Page MenuHomePhabricator

cloudvps: main/eqiad1 keystone merge
Closed, ResolvedPublic

Description

This task is to track all the work related to the keystone merge in the main/eqiad1 openstack deployments.
An email has been sent to the cloud-announce mailing list, operations scheduled for next Mon 13th Aug at 14:00 UTC (the D day).

Before D day:

  • announcements
  • prepare network connectivity: ACL, firewalling, etc
  • prepare new endpoints
  • prepare DB grants and any other SQL commands for the D day
  • prepare puppet patch to introduce the new keystone server/daemon @ cloudcontrol1003.wikimedia.org (https://gerrit.wikimedia.org/r/451314)
  • re-check nova_controller hiera keys (https://gerrit.wikimedia.org/r/#/c/operations/puppet/+/452345/)
  • other DB operations (T201674)
  • check/review the schedule/planning for concrete operations/steps on D day. Also, include some rollback instructions.

On D day:

The outcome of the operations is:

  • keystone daemon is running on cloudcontrol1003.wikimedia.org
  • keystone database is on m5
  • keystone has support for 2 regions: eqiad (the old main deployment region) and eqiad1-r (the new eqiad1 deployment region)
  • keystone database contains endpoints for both deployments
  • no local keystone database (mysql) exists in cloudcontrol1003.wikimedia.org or cloudcontrol1004.wikimedia.org

I will be using this etherpad to paste things and track ongoing work: https://etherpad.wikimedia.org/p/cloudvps-keystone-merge

Related docs:
https://wikitech.wikimedia.org/wiki/Portal:Cloud_VPS/Admin/keystone_notes
https://wikitech.wikimedia.org/wiki/Portal:Cloud_VPS/Admin/Neutron_Notes/phases
https://wikitech.wikimedia.org/wiki/Portal:Cloud_VPS/Admin/Deployments

Event Timeline

aborrero triaged this task as Medium priority.
aborrero updated the task description. (Show Details)
aborrero updated the task description. (Show Details)
aborrero updated the task description. (Show Details)

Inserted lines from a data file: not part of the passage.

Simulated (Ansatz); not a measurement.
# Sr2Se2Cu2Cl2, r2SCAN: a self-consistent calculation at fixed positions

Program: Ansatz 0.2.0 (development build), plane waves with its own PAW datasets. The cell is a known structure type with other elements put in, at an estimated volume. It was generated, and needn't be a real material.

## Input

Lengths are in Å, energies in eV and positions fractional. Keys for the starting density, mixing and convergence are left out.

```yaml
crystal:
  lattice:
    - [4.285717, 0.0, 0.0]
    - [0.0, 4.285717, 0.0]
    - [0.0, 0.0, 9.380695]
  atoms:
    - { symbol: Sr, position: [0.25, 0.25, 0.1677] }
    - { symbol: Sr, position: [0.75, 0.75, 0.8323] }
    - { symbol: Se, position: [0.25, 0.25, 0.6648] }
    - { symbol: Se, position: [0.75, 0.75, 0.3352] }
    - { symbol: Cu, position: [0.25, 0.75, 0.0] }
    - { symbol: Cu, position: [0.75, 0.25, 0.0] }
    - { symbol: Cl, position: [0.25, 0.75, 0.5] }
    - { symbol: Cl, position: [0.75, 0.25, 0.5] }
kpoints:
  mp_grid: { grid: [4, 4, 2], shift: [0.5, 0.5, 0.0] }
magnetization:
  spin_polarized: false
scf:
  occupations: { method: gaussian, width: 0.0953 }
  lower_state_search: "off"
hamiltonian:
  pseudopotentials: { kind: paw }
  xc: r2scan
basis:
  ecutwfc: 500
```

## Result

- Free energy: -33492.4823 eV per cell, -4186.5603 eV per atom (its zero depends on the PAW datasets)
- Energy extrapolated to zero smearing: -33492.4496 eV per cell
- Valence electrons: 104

Change 451314 had a related patch set uploaded (by Arturo Borrero Gonzalez; owner: Arturo Borrero Gonzalez):
[operations/puppet@production] cloudvps: merge main/eqiad1 keystone services

https://gerrit.wikimedia.org/r/451314

New endpoints are ready. On D day, we need to:

  • enable eqiad1 endpoints (they have been created, but disabled)
  • run SQL queries to update main endpoints

In m5-master:

MariaDB [keystone]> UPDATE endpoint set url='http://cloudcontrol1003.wikimedia.org:5000/v3' WHERE url='http://labcontrol1001.wikimedia.org:5000/v3';
MariaDB [keystone]> UPDATE endpoint set url='http://cloudcontrol1003.wikimedia.org:35357/v3' WHERE url='http://labcontrol1001.wikimedia.org:35357/v3';

in case of rollback:

MariaDB [keystone]> UPDATE endpoint set url='http://labcontrol1001.wikimedia.org:5000/v3' WHERE url='http://cloudcontrol1003.wikimedia.org:5000/v3';
MariaDB [keystone]> UPDATE endpoint set url='http://labcontrol1001.wikimedia.org:35357/v3' WHERE url='http://cloudcontrol1003.wikimedia.org:35357/v3';

Change 451850 had a related patch set uploaded (by Arturo Borrero Gonzalez; owner: Arturo Borrero Gonzalez):
[operations/puppet@production] cloudvps: keystone: allow IPv6 connections from foreign services

https://gerrit.wikimedia.org/r/451850

Change 451850 merged by Arturo Borrero Gonzalez:
[operations/puppet@production] cloudvps: keystone: allow IPv6 connections from foreign services

https://gerrit.wikimedia.org/r/451850

Andrew updated the task description. (Show Details)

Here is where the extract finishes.